Tuesday, June 11, 2013

Do People Actually Learn from Colbert and Stewart?

We've had some time now to review an emerging body of work that asks whether people learn from such faux news programs as The Daily Show with Jon Stewart and The Colbert Report.  While I'm not going to bore you with a formal lit review, I will try to summarize what we know so far about the effects of such "soft news" programs.
  • People view such programs differently than traditional news.  Call this the couch potato hypothesis.  With less mental effort you get less learning.  After all, most people sit down in front of the TV to be entertained and even when they do try to be informed by such content, the brain is wired differently. 
  • Similar to above is the empty-calorie hypothesis, that idea that people will rely on humorous forms of news and feel filled up, like sucking on a Coke, and won't consume their vegetables (real news).  The result?  Less knowledge.
  • What you know matters.  Well-informed folks glean more from an information source than less-informed.  That said, TV best serves those who know least, especially TV news, because of the way TV tells a story versus the traditional inverted pyramid of print news, which with its emphasis on the latest information first assumes prior knowledge.
  • Humor is thought to get in the way of learning, but to help in persuasion.  The theory is straightforward -- humor lowers our defenses, reduces counter-arguing, and is therefore more likely to persuade.  But humor interferes with actual learning.
  • The content of these faux news programs resembles in some ways the TV newscasts.  Content analyses find many similarities, though these also find dramatic differences.  It's hard to make tragedy funny, and often Colbert and Stewart take the easy way out, the easy laugh, because it can backfire if you try to make a tragedy into something it's not.  Quite simply, unless you're consuming traditional news, there are huge holes in your information, gaps found in news quizzes or measures of political knowledge.
  • But ... the people who watch these programs tend to be news junkies anyway, well-educated and young, people who "get" the jokes because they're at least moderately informed.
  • Finally, it's that "moderate" thing that matters.  It's the folks who attend to no news but watch these programs who come out losers, at least as measured by tests of political knowledge.
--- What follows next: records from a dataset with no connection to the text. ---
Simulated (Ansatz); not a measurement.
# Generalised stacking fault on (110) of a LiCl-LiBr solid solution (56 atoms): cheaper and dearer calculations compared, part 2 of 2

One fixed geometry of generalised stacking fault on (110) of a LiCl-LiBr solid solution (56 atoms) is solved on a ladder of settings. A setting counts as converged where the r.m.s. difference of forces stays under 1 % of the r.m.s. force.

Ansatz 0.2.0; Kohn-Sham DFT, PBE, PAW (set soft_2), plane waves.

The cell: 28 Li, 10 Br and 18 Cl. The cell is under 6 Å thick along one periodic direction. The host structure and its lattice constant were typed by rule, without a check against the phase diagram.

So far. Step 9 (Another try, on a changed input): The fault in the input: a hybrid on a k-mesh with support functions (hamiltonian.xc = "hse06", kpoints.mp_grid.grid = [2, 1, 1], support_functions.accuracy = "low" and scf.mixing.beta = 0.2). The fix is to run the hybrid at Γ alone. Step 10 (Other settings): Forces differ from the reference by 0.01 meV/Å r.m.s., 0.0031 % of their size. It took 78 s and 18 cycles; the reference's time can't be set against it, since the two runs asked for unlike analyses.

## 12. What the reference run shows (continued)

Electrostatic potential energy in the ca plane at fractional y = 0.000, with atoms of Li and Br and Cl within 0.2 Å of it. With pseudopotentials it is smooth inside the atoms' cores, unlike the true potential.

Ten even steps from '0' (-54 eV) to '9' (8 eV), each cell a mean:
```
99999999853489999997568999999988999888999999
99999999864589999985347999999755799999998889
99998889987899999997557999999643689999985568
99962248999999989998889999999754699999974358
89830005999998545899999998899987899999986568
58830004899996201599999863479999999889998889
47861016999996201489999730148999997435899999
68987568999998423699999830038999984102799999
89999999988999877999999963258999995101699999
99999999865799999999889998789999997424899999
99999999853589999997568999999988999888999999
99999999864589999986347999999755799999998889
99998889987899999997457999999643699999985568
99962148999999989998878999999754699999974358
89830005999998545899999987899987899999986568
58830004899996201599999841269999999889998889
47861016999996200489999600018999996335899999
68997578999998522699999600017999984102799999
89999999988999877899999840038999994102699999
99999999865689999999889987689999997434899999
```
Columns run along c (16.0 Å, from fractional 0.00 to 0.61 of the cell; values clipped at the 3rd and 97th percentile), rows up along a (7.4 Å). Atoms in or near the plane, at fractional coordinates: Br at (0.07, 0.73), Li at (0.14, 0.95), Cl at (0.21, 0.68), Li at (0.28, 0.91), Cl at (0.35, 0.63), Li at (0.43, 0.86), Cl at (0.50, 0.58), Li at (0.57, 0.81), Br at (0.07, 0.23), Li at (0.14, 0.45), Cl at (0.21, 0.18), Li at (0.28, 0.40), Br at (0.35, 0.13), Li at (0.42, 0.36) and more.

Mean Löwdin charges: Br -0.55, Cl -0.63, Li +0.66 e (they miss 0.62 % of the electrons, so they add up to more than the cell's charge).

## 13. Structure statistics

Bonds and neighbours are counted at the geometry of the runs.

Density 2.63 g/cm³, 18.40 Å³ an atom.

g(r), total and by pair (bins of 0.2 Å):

  • Beware the methodological mess-up.  Sometimes scholars will combine these two shows with the late-night talk shows (i.e., Jay Leno).  They are not the same.  Different content, different audiences, different results.  I'm in the middle of a study that finds, today, you really have to ask about exposure to specific networks (Fox News, etc.) and even specific programs (The O'Reilly Factor) to get at the kinds of effects that matter in political communication.